Anonymous wrote:Only 2 kids? Damn, your mom was a slacker.
Anonymous wrote:Oh, my father had his faults - as did my mother. I just don't remember my mother ever blaming my father for whatever misfortune - if any - she suffered in life. They were a team -both economically and as parents. My father coached the Little League Teams - even had his law firm sponsor them - my mother was the Girl Scout/Cub Scout leader. Mom took us to art museums, exhibtions and concerts (although I once went with her - just me, not my brother or sister - to the Orange Bowl for a Dolphins game). We went to baseball games with Dad. We spent summers on Cape Cod with Mom and on the Jersey Shore with Dad. And it was always a thrill when Dad's AF Reserve Squadron buzzed the house! I could see how the power in the engines of those aircraft woould strike fear into the enemies of America. It was just awesome.
As for the AF Reserve helping to pay for college, at a minimum of 40 hours flight time for month Dad brought in an additional $2000 per month (more if there were more flight hours) in today's dollars. That would pay the tuition for one kid at school, and he got to do it while doing something he loved and that provided a valuable service to the nation. There was once an ABA Journal article he had that profiled lawyers in the military reserves. Most of those profiled were doing JAG work - extensions of their civilian lives. My father flew plans - every weekend if he could. In the end, I think this is what gave his life meaning. He loved it so much.
Somehow, the men and women who raised understood their duty to themselve, their children and their nation. I am not so sure my or the upcoming generation understands anything beyond their own selfish wishes.
Anonymous wrote:Anonymous wrote:Oh, my father had his faults - as did my mother. I just don't remember my mother ever blaming my father for whatever misfortune - if any - she suffered in life. They were a team -both economically and as parents. My father coached the Little League Teams - even had his law firm sponsor them - my mother was the Girl Scout/Cub Scout leader. Mom took us to art museums, exhibtions and concerts (although I once went with her - just me, not my brother or sister - to the Orange Bowl for a Dolphins game). We went to baseball games with Dad. We spent summers on Cape Cod with Mom and on the Jersey Shore with Dad. And it was always a thrill when Dad's AF Reserve Squadron buzzed the house! I could see how the power in the engines of those aircraft woould strike fear into the enemies of America. It was just awesome.
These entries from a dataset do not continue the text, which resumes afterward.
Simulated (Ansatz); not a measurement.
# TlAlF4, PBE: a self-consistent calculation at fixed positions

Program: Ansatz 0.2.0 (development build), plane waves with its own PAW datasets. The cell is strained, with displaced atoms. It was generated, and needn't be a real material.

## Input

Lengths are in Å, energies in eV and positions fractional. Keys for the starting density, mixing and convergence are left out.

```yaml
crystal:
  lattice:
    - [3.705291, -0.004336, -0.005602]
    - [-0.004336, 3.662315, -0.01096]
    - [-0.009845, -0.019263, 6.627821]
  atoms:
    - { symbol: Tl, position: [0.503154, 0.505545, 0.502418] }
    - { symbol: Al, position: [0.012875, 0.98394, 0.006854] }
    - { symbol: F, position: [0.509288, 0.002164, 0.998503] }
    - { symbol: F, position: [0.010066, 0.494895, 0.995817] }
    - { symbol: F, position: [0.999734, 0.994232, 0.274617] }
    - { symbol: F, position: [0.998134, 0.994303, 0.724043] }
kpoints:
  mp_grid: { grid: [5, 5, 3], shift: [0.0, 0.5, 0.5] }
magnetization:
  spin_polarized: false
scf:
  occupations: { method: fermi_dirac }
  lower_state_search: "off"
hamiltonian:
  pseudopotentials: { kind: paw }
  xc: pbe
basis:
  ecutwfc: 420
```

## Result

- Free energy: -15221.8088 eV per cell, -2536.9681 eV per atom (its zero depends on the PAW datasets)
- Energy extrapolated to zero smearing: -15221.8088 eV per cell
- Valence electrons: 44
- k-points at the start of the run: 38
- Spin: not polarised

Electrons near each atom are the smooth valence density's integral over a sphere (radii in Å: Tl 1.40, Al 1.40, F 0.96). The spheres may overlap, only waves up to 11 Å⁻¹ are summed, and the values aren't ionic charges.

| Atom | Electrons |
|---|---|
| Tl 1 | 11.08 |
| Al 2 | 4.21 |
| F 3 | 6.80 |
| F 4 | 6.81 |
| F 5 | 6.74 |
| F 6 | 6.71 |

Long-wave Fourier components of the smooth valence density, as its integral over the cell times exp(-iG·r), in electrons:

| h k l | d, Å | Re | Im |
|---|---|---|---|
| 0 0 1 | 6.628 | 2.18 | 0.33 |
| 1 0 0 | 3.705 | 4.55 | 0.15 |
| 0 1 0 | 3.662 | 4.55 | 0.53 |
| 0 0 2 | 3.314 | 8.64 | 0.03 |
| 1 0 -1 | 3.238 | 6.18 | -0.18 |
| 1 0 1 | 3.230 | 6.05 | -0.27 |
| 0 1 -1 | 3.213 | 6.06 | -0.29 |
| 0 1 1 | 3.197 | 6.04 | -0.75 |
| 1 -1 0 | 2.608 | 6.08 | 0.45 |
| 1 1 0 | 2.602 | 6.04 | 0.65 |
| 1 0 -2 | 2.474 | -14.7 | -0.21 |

As for the AF Reserve helping to pay for college, at a minimum of 40 hours flight time for month Dad brought in an additional $2000 per month (more if there were more flight hours) in today's dollars. That would pay the tuition for one kid at school, and he got to do it while doing something he loved and that provided a valuable service to the nation. There was once an ABA Journal article he had that profiled lawyers in the military reserves. Most of those profiled were doing JAG work - extensions of their civilian lives. My father flew plans - every weekend if he could. In the end, I think this is what gave his life meaning. He loved it so much.
Somehow, the men and women who raised understood their duty to themselve, their children and their nation. I am not so sure my or the upcoming generation understands anything beyond their own selfish wishes.
Your mom and dad took separate vacations in the summer?
Anonymous wrote:This is why marijuana needs to be legalized...so stressed husbands in the 2K can deal with these whining complaining women and sustain some semblance of a stress-free existence.
Anonymous wrote:Anonymous wrote:
Somehow, the men and women who raised understood their duty to themselve, their children and their nation. I am not so sure my or the upcoming generation understands anything beyond their own selfish wishes.
Whither are the manly vigor and athletic appearance of our forefathers flown? Can these be their legitimate heirs? Surely, no; a race of effeminate, self-admiring, emaciated fribbles can never have descended in a direct line from the heroes of Potiers and Agincourt...
Town and Country Magazine, November 1771
Never has youth been exposed to such dangers of both perversion and arrest as in our own land and day. Increasing urban life with its temptations, prematurities, sedentary occupations, and passive stimuli just when an active life is most needed, early emancipation and a lessening sense for both duty and discipline, the haste to know and do all befitting man's estate before its time, the mad rush for sudden wealth and the reckless fashions set by its gilded youth--all these lack some of the regulatives they still have in older lands with more conservative conditions.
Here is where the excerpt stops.